BlockFi, the crypto lending platform, is on the verge of losing $80 million due to Crypto miner, Core Scientific, failing to return a loan, which could lead to BlockFi’s bankruptcy.
Cause Leading To The Event
Core Scientific, a cryptocurrency mining platform, had stated its desire to evade payments to BlockFi due to equipment funding and promissory notes. This plan was announced alongside a statement of filing from the Securities and Exchange Commission, which would provide the foundation for a complete restructure of the mining platform.
The filing took a heavy toll on BlockFi, causing its stock to plummet by as much as 77%. This severe decrease has the potential to wipe out all shares and values associated with this company. The future impact of this filing is also clear, as the company could go bankrupt and investors could lose all of their assets.
BlockFi granted a loan to this mining platform to help them support their operations, and also active in the use of assets as collateral to back up loan requests. In the event that the borrower is unable to repay the loan, the collateral is withheld and utilized to make up for the loan.
The Problem With Lending To Miners
In the case of mining, it has a negative impact on creditors (lenders); most miners save the revenues from bitcoin mining and use them to pay for ASIC servers to improve their mining activity. This leaves crypto lending firms with unpaid debt, forcing them to sue and take harsh measures in relation to the collateral submitted during the borrowing process.
In an interview with Proton, BlockFi’s Chief Risk Officer, Yuri Mishkin, stated that the company conducts several lending businesses in the crypto space, with mining loans accounting for a small portion of the company’s earnings. Mining loans have their collateral assigned to be mining equipment and similar measures are taken to ensure cooperation between lenders and borrowers within the organization.

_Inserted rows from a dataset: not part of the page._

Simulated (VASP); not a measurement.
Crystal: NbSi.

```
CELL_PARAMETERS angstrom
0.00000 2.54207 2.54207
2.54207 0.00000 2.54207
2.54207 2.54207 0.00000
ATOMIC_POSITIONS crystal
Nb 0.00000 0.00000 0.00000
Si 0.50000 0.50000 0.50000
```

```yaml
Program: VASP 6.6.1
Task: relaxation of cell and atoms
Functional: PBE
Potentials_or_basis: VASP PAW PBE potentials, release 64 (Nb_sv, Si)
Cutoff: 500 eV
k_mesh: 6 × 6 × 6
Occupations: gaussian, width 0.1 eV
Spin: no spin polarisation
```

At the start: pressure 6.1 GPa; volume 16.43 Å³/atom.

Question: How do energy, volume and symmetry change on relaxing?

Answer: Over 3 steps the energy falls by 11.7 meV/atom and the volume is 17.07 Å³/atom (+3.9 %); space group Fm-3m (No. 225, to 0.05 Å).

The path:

A recent case had a corporation downgrading BlockFi’s investment status. This company, a Private Shares Fund, alleged that BlockFi’s E warrant series was of no worth. A warrant is a signed contract between two firms that allows each company to purchase stocks at a predetermined and agreed-upon date and time. According to a report, Private Shares Fund protested about the decline in the value of BlockFi’s shares, which lowered the company’s overall rating.